Washington, Oct 20 (EFE).- US President Donald Trump said Saturday that his administration would withdraw from the Intermediate-Range Nuclear Forces Treaty (INF), which the United States signed with Russia in 1987, accusing Moscow of violating the agreement.

Trump confirmed the decision to reporters after a campaign rally in Nevada, just over two weeks ahead of the November midterm elections.

“Russia has violated the agreement. They’ve been violating it for many years and I don’t know why President Obama didn’t negotiate or pull out,” Trump said.

US media outlets had reported that National Security Advisor John Bolton was pressuring Trump to withdraw from the treaty, arguing that Russia was violating it with the development of a new cruise missile.
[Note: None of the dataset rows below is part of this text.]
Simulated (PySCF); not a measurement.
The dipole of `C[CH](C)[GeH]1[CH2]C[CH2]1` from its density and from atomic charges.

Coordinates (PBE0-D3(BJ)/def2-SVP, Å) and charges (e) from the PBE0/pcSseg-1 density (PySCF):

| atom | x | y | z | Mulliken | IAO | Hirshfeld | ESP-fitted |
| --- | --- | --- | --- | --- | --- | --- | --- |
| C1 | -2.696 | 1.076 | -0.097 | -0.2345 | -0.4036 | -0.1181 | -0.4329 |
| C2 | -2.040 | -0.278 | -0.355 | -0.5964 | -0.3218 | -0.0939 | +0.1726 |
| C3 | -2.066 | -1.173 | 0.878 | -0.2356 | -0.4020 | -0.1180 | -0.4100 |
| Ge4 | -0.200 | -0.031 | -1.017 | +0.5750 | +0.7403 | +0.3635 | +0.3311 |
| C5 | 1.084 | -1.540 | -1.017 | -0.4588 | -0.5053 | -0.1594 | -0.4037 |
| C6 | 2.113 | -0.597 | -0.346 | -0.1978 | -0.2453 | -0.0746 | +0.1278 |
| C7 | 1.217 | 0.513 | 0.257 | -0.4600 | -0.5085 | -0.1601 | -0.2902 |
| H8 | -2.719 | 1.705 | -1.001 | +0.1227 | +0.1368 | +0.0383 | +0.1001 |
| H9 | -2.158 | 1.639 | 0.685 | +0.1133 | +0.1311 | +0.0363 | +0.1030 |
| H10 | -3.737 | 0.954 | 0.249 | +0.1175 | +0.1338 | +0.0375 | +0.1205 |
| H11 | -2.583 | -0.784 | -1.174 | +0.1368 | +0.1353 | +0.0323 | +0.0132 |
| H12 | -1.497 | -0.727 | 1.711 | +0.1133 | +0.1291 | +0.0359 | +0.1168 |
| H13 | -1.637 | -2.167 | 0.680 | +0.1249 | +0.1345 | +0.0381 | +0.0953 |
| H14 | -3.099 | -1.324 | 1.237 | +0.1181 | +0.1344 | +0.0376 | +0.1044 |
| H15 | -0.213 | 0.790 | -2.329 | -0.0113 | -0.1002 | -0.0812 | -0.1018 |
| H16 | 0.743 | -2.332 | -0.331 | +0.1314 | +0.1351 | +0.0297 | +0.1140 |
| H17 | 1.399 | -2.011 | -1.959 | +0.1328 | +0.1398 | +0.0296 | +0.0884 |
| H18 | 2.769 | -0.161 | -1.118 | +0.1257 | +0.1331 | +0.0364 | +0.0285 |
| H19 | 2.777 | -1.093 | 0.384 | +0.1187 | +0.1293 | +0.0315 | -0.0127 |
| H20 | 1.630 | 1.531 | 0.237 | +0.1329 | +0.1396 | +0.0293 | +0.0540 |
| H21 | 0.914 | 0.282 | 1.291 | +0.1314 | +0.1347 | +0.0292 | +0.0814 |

Bolton left Saturday toward Moscow, where he is expected to meet with top officials from Vladimir Putin’s administration.

“We’re the ones that have stayed in the agreement and we’ve honored the agreement but Russia has not unfortunately honored the agreement so we’re going to terminate the agreement, we’re going to pull out,” the US president said.

Withdrawing from the INF would be an abrupt departure from US nuclear arms control policy, and some media outlets have even said that Bolton has been blocking talks on extending another treaty with Russia, the New Start, which was signed in 2010 and will expire in 2021.

Asked to clarify his remarks, Trump said that the US would “have to develop those weapons.”

“Unless Russia comes to us and China comes to us and they all come to us and they say, ‘Let’s all of us get smart and let’s none of us develop those weapons,’ but if Russia is doing it and if China is doing it and we’re adhering to the agreement, that’s unacceptable,” he said.

The Intermediate-Range Nuclear Forces Treaty was signed on Dec. 8, 1987, by then-Soviet General Secretary Mikhail Gorbachev and US President Ronald Reagan.

The INF was the first agreement designed to reduce the nuclear arsenals of the two countries, and led to the elimination in 1991 of all short-range and intermediate-range missiles, which was a key step to reduce tensions during the Cold War.